BLM says no to Carson City’s request to stall land swap plan
The Bureau of Land Management has denied a request by Carson City officials to extend the comment period on a proposed land swap with Douglas County that would open 440 acres for development near the county line.
Last month, Carson City officials asked the BLM to stall its comment period because of fears the plan would create “significant primary and secondary growth impacts” on its government and infrastructure.
In a letter to Carson City Development Services director Andrew Burnham, the BLM’s Carson City Field Manager, John Singlaub, said the agency sees no reason to extend the comment period beyond the May 21 deadline.
“I regret the BLM’s current planning effort in Douglas County has raised issues regarding future development, service provision and revenue allocation,” Singlaub wrote. “However, it is within our power and responsibility to resolve those differences together. The public expects it. The public deserves it.”
The BLM wants to swap 440 acres at the Douglas-Carson line for agricultural easements.
The plan is designed to encourage growth in the northernmost end of the county while maintaining open space in other areas of the county. The land is located between Sunridge Drive and the county line east of Highway 395.
In a March 22 letter from Carson City, Burnham said Carson is concerned future growth in North Douglas County will affect Carson’s emergency, health, fire, parks and recreation, libraries, traffic and transportation.
Burnham asked the BLM to extend the comment period “indefinitely” until Carson City and Douglas County can work out a specific county services agreement. Burnham added the plan is being circulated among the city’s department heads for “detailed comment” and those comments would be forwarded to the BLM.

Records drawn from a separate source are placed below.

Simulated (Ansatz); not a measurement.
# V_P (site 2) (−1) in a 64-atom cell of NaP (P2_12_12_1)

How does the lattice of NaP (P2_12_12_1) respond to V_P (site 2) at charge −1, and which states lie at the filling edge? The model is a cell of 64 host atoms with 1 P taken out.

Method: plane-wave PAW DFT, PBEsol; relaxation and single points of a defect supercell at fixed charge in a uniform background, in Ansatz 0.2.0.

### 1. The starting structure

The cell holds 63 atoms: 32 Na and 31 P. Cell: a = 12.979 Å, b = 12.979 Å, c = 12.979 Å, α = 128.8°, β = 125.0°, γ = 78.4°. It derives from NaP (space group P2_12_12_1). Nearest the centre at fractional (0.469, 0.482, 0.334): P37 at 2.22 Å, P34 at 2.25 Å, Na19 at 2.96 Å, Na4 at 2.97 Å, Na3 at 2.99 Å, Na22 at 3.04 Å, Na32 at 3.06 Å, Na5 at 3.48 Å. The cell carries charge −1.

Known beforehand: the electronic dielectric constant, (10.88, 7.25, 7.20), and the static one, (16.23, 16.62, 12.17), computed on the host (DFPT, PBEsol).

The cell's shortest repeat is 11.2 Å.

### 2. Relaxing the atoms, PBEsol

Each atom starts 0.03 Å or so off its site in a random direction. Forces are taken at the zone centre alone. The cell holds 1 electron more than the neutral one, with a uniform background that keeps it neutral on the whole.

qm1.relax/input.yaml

The request drew criticism from Douglas County commissioners, who said the deal has nothing to do with Carson City and that Carson officials are meddling in business that is between the BLM and Douglas County.
Douglas County Manager Dan Holler said the county will work with Carson City to address issues Carson City raised to the BLM.
“We will continue to meet with Carson City on these things. I believe the issues will resolve themselves,” Holler said.
In the BLM letter, Singlaub wrote that Carson City can protest the plan to the BLM director in Washington, D.C., but hopes the issue can be solved without going to that level.
“It is my hope that the issues and concerns you have expressed can be resolved with Douglas County and with the BLM locally, without having to turn to Washington for a final decision,” Singlaub wrote.
The agency has been working with Douglas County on the plan, which identifies suitable BLM lands for transfer into private ownership, and opportunities to protect agricultural and environmentally sensitive lands, Singlaub said.
Both Douglas County and the BLM have hosted joint public meetings and workshops to amend the Douglas County Master Plan and the BLM’s land use plan, to bring them into compliance. A similar planning effort was done with Carson City in 1996, Singlaub wrote.
Singlaub said the BLM recognizes the land in question to be near Carson City and is aware both counties are looking at ways to share revenues and services.
“One idea presented for consideration has been the creation of an Economic Enterprise Zone that would straddle the county line,” Singlaub wrote. “We encourage the city to continue discussions with the county and see the outcome of those discussions as the best way to address your concerns.”